Ataúlfo (honey) mangos are the best variety of mango available in the West for this Thai dessert. Compared to the more common Tommy Atkins mangos (usually available year-round), they are smaller, sweeter, more flavorful, and less fibrous. They’re available from late February to early August. You can find Thai sticky rice, sweet rice, or glutinous rice at well-stocked grocery stores, Asian markets, or online.

17 replies
  1. Liz Looney
    Liz Looney says:

    Is there a typo about how much mango? It says 2 ounces, which is just about 1 or 2 little cubes. Then it says “about 6 each”, which makes no sense. I think it might mean 2 mangoes, about 6 ounces each.

  2. Nisha Vora
    Nisha Vora says:

    Hi Liz, I’m the author of this recipe, and it appears to have been incorrectly pasted here from my cookbook. This is what the ingredients should say for the mango: “2 ripe Ataúlfo (honey) mangoes (about 6 ounces each), peeled, pitted, and thinly sliced or diced.” Hope that helps!

  3. Alisonwanderlust
    Alisonwanderlust says:

    Just back from 3 weeks in Thailand where i got addicted to Mango Stick Rice. This recipe is as good as anything I ate there. Happy girl!

  4. David
    David says:

    What happens with the 2 tbsp of coconut milk? I see 2/3 for the first milk to soak rice, the rest minus the 2 tbsp…what’s the 2 tbsp for?

  5. Nisha Vora
    Nisha Vora says:

    Hi David, I’m the author of this recipe. You put the 2 TBSP coconut milk in a small bowl and add the 1 TBSP cornstarch to it, stirring to combine – this is the slurry.

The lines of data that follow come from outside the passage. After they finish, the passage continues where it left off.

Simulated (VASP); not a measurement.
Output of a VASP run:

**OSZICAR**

    The rest of the coconut milk (remaining 2/3 cup minus this 2 TBSP) goes in the saucepan, as indicated in step 8. Once it simmers, you add the slurry and whisk to combine.

    Hope that helps.

  6. John
    John says:

    Hi Nisha, once I have let the liquid absorb into the rice in the covered bowl for 20 minutes, should I leave the bowl covered or uncovered for the up to two hours at room temperature until I am ready to serve? How cool should I let the rice get before serving?

  7. Nisha Vora
    Nisha Vora says:

    Hi John, you can leave the bowl covered when it rests at room temperature (minimum of 20 minutes, maximum of 2 hours). The coconut cream mixture (step 8) gets warmed on the stove and then poured over the mounds of rice, so it’s fine if the rice is at room temperature, as the coconut cream will lightly warm the rice.

  8. Mars
    Mars says:

    Hi! Does anyone know if only canned coconut milk will work? Would something like plain, unsweetened SILK coconut milk work?

  9. Nisha Vora
    Nisha Vora says:

    Hi Mars, I’m the author of this recipe. I haven’t tried any other milks since canned full-fat coconut milk is traditional in this recipe, but most other milks, including carton coconut milks, are not thick enough to get the precise texture you’re looking for. I don’t think it would be bad, just won’t be the best version of the recipe.

  10. L. Le
    L. Le says:

    I didn’t believe this recipe would be as good as it is but I never want to buy mango sticky rice again! It’s THAT good. Also really easy.